Sorry to report, but MAX has dropped Elevation without audio description. Unlike a few previous films where I couldn’t confirm the existence of an audio description track, I’m 100% sure this film has one, and MAX just didn’t care enough to procure it. Decisions like this at a time when it seems like companies can’t run fast enough from disabled individuals, and there are multiple current lawsuits pending to strip us of protections, and argue that the government and private companies have the constitutional right to discriminate against us, every little thing like this is amplified a thousand times over. Maybe MAX doesn’t feel like that’s a fair representation, but do they also want me to comb their catalog to come up with a list of titles they are currently hosting without audio description that also have available known tracks? Because I will. It isn’t just this one track, but this is a big new premiere for them. This is either apathy, or driven with intentionality, and both are unacceptable.
TV Shows Watched: Win Or Lose: S1E2 (Disney Plus) with audio description, Severance: 2E6 (Apple Plus) with audio description, Going Dutch: S1E? (Hulu) no audio description, Court Of Gold: S1E2 (Netflix) with audio description, Invincible: S3E2 (Amazon) with audio description, and The Rookie: S7E7 (Hulu) with audio description.
Best Episode: Severance- Again, it isn’t even close. This series continues to surprise me with its superior second season that feels somehow more mysterious and dangerous. Season 1 almost had a whimsical approach in the beginning. That is totally gone from this season.
Runner Up: Going Dutch: I almost picked Invincible, but despite the lack of audio description, I’ve actually enjoyed Denis Leary’s somewhat formulaic grumpy old man comedy. In this episode, he thinks he’s being promoted, but isn’t, and has to host his rival, who was. He ends up putting on a smile, due to his daughter (who he shares command with), and playing nice, until he learns that his daughter (who would be more than qualified for a promotion she’s set to get) is being led along. Plus, Danny Pudi is here, and I can’t be mad at anything with Abed.

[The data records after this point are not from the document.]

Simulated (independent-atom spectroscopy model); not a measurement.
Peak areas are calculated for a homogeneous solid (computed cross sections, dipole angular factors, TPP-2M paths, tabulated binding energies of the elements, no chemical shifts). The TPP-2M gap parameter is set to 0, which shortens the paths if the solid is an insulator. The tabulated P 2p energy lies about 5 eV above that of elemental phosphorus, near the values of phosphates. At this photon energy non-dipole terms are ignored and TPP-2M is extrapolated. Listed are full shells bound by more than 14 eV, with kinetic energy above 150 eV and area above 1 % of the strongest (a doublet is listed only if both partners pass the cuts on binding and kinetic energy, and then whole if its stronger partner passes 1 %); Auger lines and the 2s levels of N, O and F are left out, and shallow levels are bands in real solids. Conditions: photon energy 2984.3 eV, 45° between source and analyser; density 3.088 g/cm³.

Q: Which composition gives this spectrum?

Best Performance: Tramell Tillman as Melilchick (severance)- After spending the first season as a studious second fiddle to Patricia Arquette, he managed to elevate himself to the manager of the innies and has maintained a calm collection that has just struck me all season as dissociative. But, in episode 6, after having previously been given a performance review, he found himself having to rectify his problems. One of those problems? he’s too smart. Can you imagine being told you are too verbose, and being required to tone down your use of “big words”? In a management role? Well, neither can he, and sitting alone in his office, staring at a mirror, trying to simplify one sentence was causing him visible anguish in one of this season’s most powerful moments.
Runners Up: John Tuturro, Christopher Walken, and John Noble (Severance)- A long time coming. At the end of the last episode, we were promised a dinner, after seeing who was following Irv in that car. And a dinner we got. A dinner that explored the theological implications of innies, do they have a soul, do they go to heaven? Hearing Walken say “rapscallion” was enough to make the scene work, but to have a scene with three old guys that had this strong undercurrent of sexual tension was pretty impressive. They talked around it. They didn’t want to address the elephant in the room, until Fields (Noble), the one person without an innie finally did. And although he claimed to not have any ill will toward the outtie version of Irv for his innie having a relationship with his husband, it was clear this had weighed on him. The fancy dinner, the wine, the pleasantries, ultimately was reduced to a spurned husband wanting to know what no one really knew. What went on inside that building between these two men?
Best Audio Description- Severance- To be fair, Severnce does seem to sweep every Saturday, even if I throw new shows at it. Last week, none of these shows were up against it. It has a new batch, and Severance, which is proving to be the best show on television right now, also has the best audio description of the bunch. This time, it had a lot to do with capturing the emotional complexities the actors above brought to their rather uncomfortable sequences.
Runner Up: Invincible- It has a ton of science fiction fight sequences, and characters using their superpowers. It was a pretty clear leader as well.
Best Moment Of Audio Description: Invincible: There was a lot of fighting, but I’d actually single out the description around the madness Mark was feeling when the chip in his head started to affect him. It was also during a fight sequence, but that specific moment.
Runner Up: Welcome Back? (The Rookie)- After an odd two week span of watching without audio description, the runner up is simply turning on the show to find out it had audio description. it really is the little things, but this little thing also highlights how pathetic it is that I should even need to point this out. it’s like “after eating at the same restaurant for the past two weeks, and experiencing food poisoning, I was pleased to find out that this time… I didn not shit my brains out. Huzzah for small victories!”
Worst Of…..- Win Or Lose- I need Disney to provide me audio description. I need Disney to allow audio description providers, professionals in their field, to create their own tracks, unobstructed by any list of “do’s and do nots” It is incredibly offensive and reductive to know that Disney explicitly is hellbent on making diverse content for sighted audiences, while also producing auditory experiences for blind and low vision users that could not be more homogenized if they tried. What is the point of “drawing creativity from diversity”, if you aren’t willing to stand by that in all forms? The fact that anyone would actually think to not continue to include diversity in the audio description, means you don’t actually find that diversity you draw from actually important. It is just bullshit you throw out to make the world think you care. If you actually celebrated diversity, when you have diverse casts like in this show, or Your Friendly Neighborhood Spider-Man or Percy Jackson, that you would actually want all of your audiences to recognize that very important diversity. instead, much like the rest of the world currently running from DEI like it is the measles outbreak in Texas, you are showing it to sighted people, and making a concerted effort to keep blind people away from any knowledge that they too might be represented on screen. Blind kids know they are black, Hispanic, Asian, indigenous, etc., so hiding their representation from them is degrading and utterly stupid.